I know funding is gathered from many localities, and so expansions must also benefit them, but currently daily metro rail ridership is around 200k people. These two expansions alone (Sepulveda Pass and K Line Northern Extension) are expected to add something like 120k and 60k daily riders respectively, nearly doubling the entire rail ridership in two expansions, and yet are a decade or two out, at least.

Instead, some very incremental ridership increase-lines appear to be studied, funded, and opening well ahead of these major projects, e.g.:

  • K Line extension to Torrance (2 stations, estimated increase in ridership by a whopping 5k or so for $ billions)
  • A Line extension to the next galaxy over
  • ESFV in the remarkably unwalkable east/northern SF Valley
  • Probably a number of other obvious ones I'm forgetting. I mean even most of the K Line doesn't really seem to go to any sort of very transit-oriented, walkable, developed at all places?

The SP is the single busiest corridor in the USA if I recall correctly. KLNE will go to some of the highest density areas in the city. SP will connect D line and E line, which will connect large job centers. The combination of these lines will create multiple transit loops.

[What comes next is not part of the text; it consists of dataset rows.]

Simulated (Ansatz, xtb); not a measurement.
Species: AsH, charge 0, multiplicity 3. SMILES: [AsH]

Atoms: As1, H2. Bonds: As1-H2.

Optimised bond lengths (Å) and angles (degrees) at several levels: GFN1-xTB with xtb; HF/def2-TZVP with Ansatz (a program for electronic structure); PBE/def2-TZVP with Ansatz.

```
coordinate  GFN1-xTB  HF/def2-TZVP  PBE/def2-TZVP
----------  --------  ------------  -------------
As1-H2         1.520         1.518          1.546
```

Overall, these lines will create a system people can immediately recognize as a functional transit system, with multiple ways to get someplace, in areas that are dense and walkable, and that make sense.

Having these lines will also drum up far more support for the system as a whole, which may have compounded positive effects.

So, why are all of these other far less consequential lines being studied, funded, prioritized, and built to such a large extent than the big dogs that are SP and KLNE?

  • If I might add, the Vermont Subway is my Roman Empire. The recent Nandert video on it only multiplied my obsession over it, especially if it went through Pico-Union to Glendale. It’d absolutely revolutionize transit in one of the densest, highest transit ridership areas of the city, and yet it gets crumbs.

    I took the green line for years and oftened wondered…..why does it make a left at aviation instead of right to the AIRPORT!

    Then I wondered….why doesn’t it start at the Norwalk Metrolink station.

    Nothing makes sense when they design these things….or don’t

    nimbys. norwalk stopped them from linking to the metro link station.

    I’d be so happy if Metro sent the Vermont line northeast to Glendale, as nandert suggested.

    Bingo! Metro is already considered racist by the Bus Rider's Union and has been sued and LOST. How would spending billions to white Weho, billions to white Westside/UCLA and white Sepulveda Corridor look? Metro would be sued again and this time would lose bigly. Possibly another consent decree would be ordered as in 1996. Personally I think that this is an impractical way of expanding a transit system. But if you're here on Reddit always talking about social and environmental justice, now's the time to live up to it.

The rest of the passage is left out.